Tools for Interpreting SRTI Results in Context

Section Report Comparison Means

Whatever your approach to summative evaluation, because of the imprecise nature and positive response bias inherent in student ratings of instruction, we include comparison group means on the SRTI Section Report to help provide a context for interpreting results for an individual instructor (Figure 1). Item means are provided at the program/department, school/college, and campus level for all courses at the same level (undergraduate or graduate) and in the same enrollment category as the rated section (e.g., undergraduate sections with 120 or more enrolled). The comparison group means are calculated using combined SRTI results for the previous two academic years and are only reported for groups that have 10 or more sections. 

We also include an interval measurement around each instructor mean rating called a “credible interval”. Conceptually similar to a confidence interval, the 90% credible interval is based on a different set of statistical assumptions that are more appropriate for SRTI data than traditional confidence interval construction.

Figure 1: SRTI Section Report Page Two (Excerpt) - Mean Comparisons Within Class Size

What to Note

  • Do not treat comparison group results as an absolute standard or line of demarcation between “passing” and “failing” instructor performance.
     
  • Also avoid using trivial differences in mean scores to rank or compare the teaching performance of individual instructors or when comparing results for an individual instructor to a comparison group. The credible interval around each instructor mean provides the true range of possible scores and helps determine whether an observed difference in SRTI means is one worthy of attention. Additional details on the construction and interpretation of the credible interval can be found in the following report: Interpreting Ratings in Context: The Credible Interval.

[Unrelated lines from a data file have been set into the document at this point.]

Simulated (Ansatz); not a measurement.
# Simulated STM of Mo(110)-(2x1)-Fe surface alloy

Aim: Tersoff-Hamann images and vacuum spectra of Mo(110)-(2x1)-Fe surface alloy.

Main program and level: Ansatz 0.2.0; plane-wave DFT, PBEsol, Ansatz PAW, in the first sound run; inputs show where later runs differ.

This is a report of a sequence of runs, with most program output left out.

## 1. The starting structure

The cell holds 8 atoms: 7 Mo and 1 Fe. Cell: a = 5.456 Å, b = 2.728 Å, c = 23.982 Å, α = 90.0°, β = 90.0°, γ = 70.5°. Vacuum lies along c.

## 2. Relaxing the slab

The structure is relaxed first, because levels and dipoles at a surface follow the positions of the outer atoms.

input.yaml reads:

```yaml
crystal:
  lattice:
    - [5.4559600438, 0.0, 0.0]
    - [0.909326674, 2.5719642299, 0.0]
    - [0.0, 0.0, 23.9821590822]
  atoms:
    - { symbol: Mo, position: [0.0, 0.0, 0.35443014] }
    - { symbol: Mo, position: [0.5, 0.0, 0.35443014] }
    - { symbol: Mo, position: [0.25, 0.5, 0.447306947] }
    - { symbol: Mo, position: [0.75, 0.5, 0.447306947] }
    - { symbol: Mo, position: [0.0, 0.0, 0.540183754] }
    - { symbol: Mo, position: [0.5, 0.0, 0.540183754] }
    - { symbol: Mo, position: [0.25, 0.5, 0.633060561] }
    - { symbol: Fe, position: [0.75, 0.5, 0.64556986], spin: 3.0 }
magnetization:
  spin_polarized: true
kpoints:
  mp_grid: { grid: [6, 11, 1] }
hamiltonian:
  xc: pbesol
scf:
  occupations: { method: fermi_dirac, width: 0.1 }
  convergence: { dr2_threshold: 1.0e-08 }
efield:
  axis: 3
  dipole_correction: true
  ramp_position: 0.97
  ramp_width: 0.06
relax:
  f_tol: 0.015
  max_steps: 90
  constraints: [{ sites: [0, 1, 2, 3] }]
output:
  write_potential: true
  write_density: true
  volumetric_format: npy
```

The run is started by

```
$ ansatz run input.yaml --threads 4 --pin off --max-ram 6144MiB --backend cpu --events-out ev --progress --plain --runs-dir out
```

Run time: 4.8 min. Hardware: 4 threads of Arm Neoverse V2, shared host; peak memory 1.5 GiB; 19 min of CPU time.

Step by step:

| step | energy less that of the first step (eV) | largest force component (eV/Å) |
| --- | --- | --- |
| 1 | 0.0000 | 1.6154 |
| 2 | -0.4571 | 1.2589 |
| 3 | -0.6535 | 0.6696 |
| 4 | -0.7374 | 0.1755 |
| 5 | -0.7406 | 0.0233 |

Student ratings of instruction are best at distinguishing the extremes - that is, instructors whose ratings are well below or well above average. They lack the precision for ranking or making fine distinctions among the majority of instructors whose ratings fall somewhere in the middle. Figure 2 shows the distribution of means for all undergraduate sections with five or more respondents on global item 12, “What is your overall rating for this course.”  Notice the middle 40 percent of sections have means somewhere between 3.7 and 4.3. Figure 2 also demonstrates the positive response bias typical in student ratings. Though the midpoint of the 5-point response scale is 3.0, “About average”, this should not be interpreted as an “average” rating; 70% of courses had a mean rating of 3.4 or higher, for an average rating of 3.9, almost a full point above the item midpoint.